When distributing Python packages, you often need to include more than just .py files. Two common requirements are non-code data files (configuration templates, images, schemas, etc.) and binary extensions (compiled C/C++/Rust code). The packaging ecosystem handles these fundamentally different assets in distinct ways, and understanding these mechanisms is crucial for successful distribution.

Including Package Data Files

The setuptools library provides the primary mechanism for including non-code files. Historically, the package_data argument in setup.py was used, but modern practice favors declaring these inclusions in a pyproject.toml file using the [tool.setuptools.package-data] table. This method is more declarative and separates configuration from code.

The syntax is straightforward: the key is the package name, and the value is a list of glob patterns relative to that package’s directory. For example, to include all .json files and everything in a templates/ directory within a package named mypackage, you would configure it as follows:

# pyproject.toml
[build-system]
requires = ["setuptools>=61.0", "wheel"]
build-backend = "setuptools.build_meta"

[tool.setuptools.package-data]
mypackage = ["*.json", "templates/*"]

A critical pitfall is that these patterns only match files that are under version control if you use a modern setuptools version with a pyproject.toml file. This is a safety feature to prevent accidentally packaging temporary or local files. Therefore, you must git add any data files you intend to include. To access these files at runtime, you should use the importlib.resources API, which provides a filesystem-agnostic way to read resources from within a package.

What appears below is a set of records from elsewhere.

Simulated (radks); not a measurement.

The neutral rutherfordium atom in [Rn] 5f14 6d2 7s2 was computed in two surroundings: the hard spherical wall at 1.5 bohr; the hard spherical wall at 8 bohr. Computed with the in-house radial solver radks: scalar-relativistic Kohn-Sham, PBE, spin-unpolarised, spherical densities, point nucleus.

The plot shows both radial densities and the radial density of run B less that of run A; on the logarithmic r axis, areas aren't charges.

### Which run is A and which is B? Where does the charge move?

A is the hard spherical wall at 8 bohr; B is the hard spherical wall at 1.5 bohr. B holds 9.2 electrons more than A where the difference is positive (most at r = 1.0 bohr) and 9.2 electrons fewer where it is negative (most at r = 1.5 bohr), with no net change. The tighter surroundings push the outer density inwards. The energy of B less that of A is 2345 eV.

# Example of reading a data file at runtime
from importlib import resources

try:
    # For Python 3.9+
    with resources.files("mypackage").joinpath("config.json").open('r') as f:
        config_data = f.read()
except AttributeError:
    # Fallback for older Python versions
    with resources.open_text("mypackage", "config.json") as f:
        config_data = f.read()

Including Binary Extensions

Binary extensions are shared libraries (e.g., .so files on Linux, .dylib on macOS, .pyd on Windows) that are compiled from languages like C, C++, or Rust. They are integrated into Python packages using the setuptools.Extension class. This class describes the extension module to the build system, specifying source files, include directories, compiler flags, and linked libraries.

The ext_modules parameter in your setup() function (or in pyproject.toml under [tool.setuptools]) is a list of these Extension instances. The build process will then compile the source code into a platform-specific binary wheel.

# setup.py (alternative to pyproject.toml configuration)
from setuptools import setup, Extension

module = Extension(
    'mypackage.mymodule',  # Full module name for the extension
    sources=['src/mymodule.c', 'src/helper.c'],  # List of source files
    include_dirs=['/usr/local/include'],  # Directories for header files
    libraries=['ssl', 'crypto'],  # System libraries to link against
    define_macros=[('DEBUG', '1')]  # Preprocessor macros
)

setup(
    name="mypackage",
    version="1.0.0",
    ext_modules=[module]
)

The most significant challenge with binary extensions is handling platform compatibility. A source distribution (sdist) contains the C source code and must be compiled on the target machine, which requires the user to have the correct compiler toolchain installed. This is often a major hurdle for end-users. The solution is to build platform wheels (e.g., manylinux wheels for Linux, macOS wheels for Apple platforms, and Windows wheels). These are pre-compiled binary distributions that can be installed directly by pip without any compilation. Tools like cibuildwheel automate the process of building these wheels across multiple platforms in CI/CD pipelines.

Best Practices and Common Pitfalls

  1. Always Build Wheels: Never rely on users successfully building from an sdist. Always build and upload pre-compiled wheels for every platform you wish to support. This provides a seamless installation experience.
  2. Use MANIFEST.in for SDist-Only Files: The package_data configuration only affects wheel builds. If you need to include files (like documentation or license files) only in your source distribution, you must use a MANIFEST.in file.
  3. Test on Clean Systems: The build environment on your development machine is likely contaminated with libraries and headers. Always test building your package in a clean, minimal environment (like a Docker container) to uncover hidden dependencies that would cause the build to fail for your users.
  4. Leverage pyproject.toml: For new projects, prefer declaring your configuration in pyproject.toml under [tool.setuptools] rather than in setup.py. This is the modern standard defined in PEP 621 and keeps your project metadata static and tool-agnostic.
  5. Resource Access Path: A common mistake is using __file__ and then manipulating paths to find data files. This will break if your package is installed in a zip file (e.g., within a .egg). Always use importlib.resources as it is designed to work regardless of how the package is stored.